3.1. The colored rate adaptive shapers
The srRAS and the trRAS described in the previous section do not look
to the status of the meter nor to the color of the first packet at
the head of the shaper. This means that a RAS could delay a packet
even if this packet is in-profile. This could be a problem in some
environments. To solve this problem, we propose a colored RAS which
behaves as shown in figure 4.
Status Result
+----------+ +----------+
| | | |
V | | V
+--------+ +-------+ +--------+
Incoming |colored | | | | | Outgoing
Packet ==>| RAS |==>| Meter |==>| Marker |==>Packet
Stream | | | | | | Stream
+--------+ +-------+ +--------+
Figure 4. colored RAS
The two rate adaptive shapers (srRAS and trRAS), calculate a shaping
rate, which is defined as the maximum of the estimated average
incoming data rate and some function of the buffer occupancy. Using
this shaping rate, the RAS calculates the time schedule at which the
next packet of the shaper must be released. The main idea of the
colored RAS is quite simple : if the packet at the head of the queue
of the colored RAS would be conforming at an earlier instant than the
time schedule computed by the RAS, then this packet can be
transmitted as soon as it becomes conforming. This means that when
the colored RAS has to schedule the release time of the next packet,
the colored RAS asks the meter for its status.

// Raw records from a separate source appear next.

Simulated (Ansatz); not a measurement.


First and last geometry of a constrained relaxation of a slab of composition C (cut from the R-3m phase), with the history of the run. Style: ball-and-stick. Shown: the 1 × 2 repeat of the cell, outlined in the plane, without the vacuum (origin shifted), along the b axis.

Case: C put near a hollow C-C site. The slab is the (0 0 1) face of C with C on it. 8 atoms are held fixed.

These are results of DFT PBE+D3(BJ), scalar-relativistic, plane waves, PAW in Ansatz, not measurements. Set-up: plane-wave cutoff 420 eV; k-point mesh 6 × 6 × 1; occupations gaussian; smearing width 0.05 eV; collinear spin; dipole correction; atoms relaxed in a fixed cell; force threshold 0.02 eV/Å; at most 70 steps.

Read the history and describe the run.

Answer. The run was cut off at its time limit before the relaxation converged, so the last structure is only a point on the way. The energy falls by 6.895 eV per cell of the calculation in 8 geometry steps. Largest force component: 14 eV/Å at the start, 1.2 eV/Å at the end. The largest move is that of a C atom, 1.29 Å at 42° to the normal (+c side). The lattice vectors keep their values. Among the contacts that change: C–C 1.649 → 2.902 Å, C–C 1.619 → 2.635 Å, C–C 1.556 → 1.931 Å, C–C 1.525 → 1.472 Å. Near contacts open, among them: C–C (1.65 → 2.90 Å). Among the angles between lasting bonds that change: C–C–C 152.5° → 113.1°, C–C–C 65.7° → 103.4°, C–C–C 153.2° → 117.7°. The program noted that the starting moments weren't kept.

If the packet at the head of the queue of the colored RAS does not
become conforming at an earlier instant than the time schedule
computed by the RAS, then we have three possibilities:
1) transmit the packet at the time schedule computed by the RAS (we
call this the SHAPED mode further on),
2) transmit the packet immediately to prevent large delays (we call
this the FAST mode further on), or
3) we can transmit the packet at the time schedule when it becomes
conforming to the best color before the time schedule computed by the
RAS (we call this the PROMOTED mode further on).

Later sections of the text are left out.